Insights

The Insights panel provides information regarding session failures or slowness in your environment. Drilling deeper into specific metrics with these insights helps troubleshoot and resolve session failures or slowness faster. Failure Insights specifically help administrators to improve the session availability, which is an important factor that determines user experience. These insights are designed to aid in proactive monitoring of the user experience. Hence, Insights are displayed for the current failures in the system (refreshed every 15 minutes).

Director Insights

Clicking the insights icon from the Dashboard displays the insights pane with details about the insights and options to drill down to the Machines or Connections view. Admin can also navigate to alert configuration from the panel.

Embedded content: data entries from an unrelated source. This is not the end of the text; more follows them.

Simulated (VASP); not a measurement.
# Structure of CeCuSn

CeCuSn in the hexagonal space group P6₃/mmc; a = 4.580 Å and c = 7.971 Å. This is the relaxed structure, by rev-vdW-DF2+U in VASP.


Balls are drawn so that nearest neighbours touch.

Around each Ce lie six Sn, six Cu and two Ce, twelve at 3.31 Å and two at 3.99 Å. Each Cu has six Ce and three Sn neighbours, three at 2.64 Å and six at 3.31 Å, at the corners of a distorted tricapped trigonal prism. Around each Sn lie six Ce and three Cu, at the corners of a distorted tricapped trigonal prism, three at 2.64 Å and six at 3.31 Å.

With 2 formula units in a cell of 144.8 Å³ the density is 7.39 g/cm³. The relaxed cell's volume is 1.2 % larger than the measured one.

Blackhole Machines, Zombie Sessions, Overloaded Machines, and Session failure Insights are available on this panel. Each insight upon expansion displays a link to the failed sessions or the machines hosting them. This leads to the Filters view containing the failed machines or sessions. Further drill-down is possible from here when you click on a specific machine or session to see the detailed metrics.

The expanded view for each insight shows top failure patterns detected with respect to the site, Delivery Group, single or multi-OS session machines. These patterns are aimed at helping administrators spot if there is a specific cohort of users experiencing the issue. In cases where the system is unable to highlight any patterns due to a distributed cohort, it is recommended to drill down to self-analyze. Also, actions that are recommended to be taken to troubleshoot and resolve the issues are shown.

Black hole machines

Some machines in your environment though registered and appearing healthy might not service sessions brokered to them, resulting in failures. Machines that have failed to service four or more consecutive session requests are termed as Black hole machines. The reasons for these failures are related to various factors that might affect the machine, such as insufficient RDS licenses, intermittent networking issues, or instantaneous load on the machine. These failures do not include failures due to capacity or license availability. The presence of black hole machines in the environment increases session failures, resulting in poor session availability. The Black hole machines insights show the number of black hole machines identified in your environment.

Black hole

Recommended actions for Black hole machines:

  • Check RDS license on the machine
  • Put the machine in maintenance mode
  • Reboot

The Patterns Detected section shows the top patterns noticed in black hole machines with respect to the following criteria:

  • Number of black hole machines running single-session or multi-session OS
  • Delivery Group with highest number of impacted machines

Zombie Sessions

The Zombie Sessions sub-pane shows information on session failures that have occurred due to zombie sessions in the environment. A zombie session is an abandoned session on a single-session OS machine resulting in new session launches on the machine to fail. Attempts to launch sessions on this machine fail with an “Unavailable Capacity” error. All future session launch attempts fail until the abandoned session is terminated. Zombie session insights aim to help spot these machines with abandoned sessions and to proactively mitigate these failures.

Zombie Sessions

Recommended actions for Zombie Sessions:

  • You can log the users out of the Zombie sessions using Monitor for Citrix DaaS sites.
  • You can reboot the machines containing Zombie sessions.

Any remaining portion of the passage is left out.